I’ve had mixed feelings about Mother’s Day, and I’ve definitely had mixed feelings about writing about Mother’s Day. 

So, I guess this post is four Mother’s Days in waiting and I’m left asking, “do I really have anything to add?”

I remember an undergraduate professor reposting a poem she stumbled across while struggling through growing her family. It was one of the first times I read another’s words about infertility and could relate so deeply.

By this time, I had written brief thoughts down on my frustrations with not yet having a child. Some were scratched out on paper, others were typed into my phone. But they all had a common thread, I was struggling to find purpose in the pain I was feeling.

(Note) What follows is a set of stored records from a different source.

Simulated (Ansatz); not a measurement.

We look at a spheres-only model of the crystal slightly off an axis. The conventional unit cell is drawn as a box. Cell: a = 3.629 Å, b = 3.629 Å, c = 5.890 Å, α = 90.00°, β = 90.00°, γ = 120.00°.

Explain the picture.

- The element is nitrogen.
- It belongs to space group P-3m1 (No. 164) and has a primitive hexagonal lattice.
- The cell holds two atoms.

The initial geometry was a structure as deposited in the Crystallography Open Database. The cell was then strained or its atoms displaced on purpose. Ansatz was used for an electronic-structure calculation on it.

I think it’s difficult to sit in the pain of suffering and not know what purpose it serves.

 

Of course, at the time, I attempted to comfort myself with what I had been told was true, that God was using this time in my life to shape me and draw me to Him.

But did I believe it?

I don’t know. I don’t think I did. I did a lot to run away from Him and His people. I hid, sometimes literally, but most of the time figuratively.

I remember going to one of my first church services celebrating Mother’s Day, frustrated at the baby dedications.

Didn’t people know? Hadn’t they been exposed to the raw pain that celebrating new life inflicts on a day when women are collectively reminded of the pain of not having a child or of losing a mother?

I still find myself turning to writing when I’m processing. It might be a joyous occasion, it might be out of anticipation, it might be out of confusion, and it might be out of pain.

I wrote this short poem last year out of a mixture of all of those things. In the course of one week, a dear friend lost a pregnancy, another announced, and another delivered. My heart couldn’t process the pain and joy, so I wrote down what I could.


In one week we weep,
Rejoice,
And celebrate

Baby in the womb,
Baby in the womb,
Baby in the womb,

Help us to remember you,
Protect you,
Welcome you


As we celebrate the mothers who have shaped us, both in body and in spirit, and as we grieve the children lost, both in body and in spirit, let us remember, protect, and welcome.

This day is a joyous day to celebrate. This day is also a painful day to mourn with women.

Let us live in the spirit of Romans 12:15 and rejoice with those who are rejoicing. Let us also take time to weep with those who weep.

It can be easy to be on the side of rejoicing and fear causing pain towards those who are weeping. It can also be easy to be on the side of weeping and be bitter towards those who are rejoicing.

But in the middle, as we seek God for comfort and are present to help each other, we find this beauty: giving grace to others and receiving it in return.

As I reflect on the last four Mother’s Days, I can see how the Lord has used this time of infertility to mold me. He has softened my bitter heart, has strengthened my crippled spirit, and has restored my broken soul.

I’m not sure where you are this Mother’s Day: maybe you’re an empty nester for the first year, maybe you’ve recently given birth, maybe you’re in a season of waiting, maybe you’re mourning the loss of your mother, or maybe you’re looking forward to the day you can actually rest from the busyness of children.

Wherever you are and whatever season your life, I pray your day is met with the grace, strength, and comfort of our God.